Real Simple has a good, practical article on how to say “no.” Not that I intend to follow any of the advice. But Duke Robinson, author of “Too Nice for Your Own Good” lays out a few awkward situations, and how you can break free of getting stuck doing something, or paying for something you don’t want to. The one on saying “no” for the sake of your wallet was good for me, since recently I’ve been in that uncomfortable position where I have to tell friends that I can’t afford to eat at the elegant bayside restaurant. The cheap diner will do just fine, thanks. Here is Robinson’s advice for that situation.
Request: A friend in need asks for a Trump-worthy loan.
What You Should Say: “I wish I could, but as a rule, I don’t lend money to friends.”
Why It Works: It’s clear that you are not singling out this person as untrustworthy.
Why You Shouldn’t Feel Guilty: Lending any amount of money can cause problems, says Don Gabor, a communications trainer and the author of “Words That Win”: “It can change the nature of your relationship if the person doesn’t pay you back.”
How to Avoid the Situation in the Future: Never lend money to friends and you won’t get a reputation as a walking, breathing ATM.
Another tricky money situation …
Request: A coworker wants you to chip in $25 for a gift for a colleague you wouldn’t recognize at the watercooler.
What You Should Say: “Oh, I’ve never really had a conversation with Sam. I think I’ll just wish him a happy birthday in person.”
Why It Works: Chances are, the person taking donations has no idea how close you are (or are not) with the intended recipient. By clarifying the nature of your relationship — and emphasizing your intention to get to know the person better — you come across as thoughtful rather than cheap.

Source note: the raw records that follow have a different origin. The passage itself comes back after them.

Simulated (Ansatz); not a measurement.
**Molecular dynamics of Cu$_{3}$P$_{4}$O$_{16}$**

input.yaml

Why You Shouldn’t Feel Guilty: “A gift isn’t a gift if it’s an obligation,” say etiquette writers Kim Izzo and Ceri Marsh, authors of “The Fabulous Girl’s Guide to Grace Under Pressure.”
How to Avoid the Situation in the Future: If workplace gift giving is getting out of hand, take the lead in restoring sanity by circulating a card before someone can break out the gift-donation plate. Make sure others know you don’t expect anything on your birthday.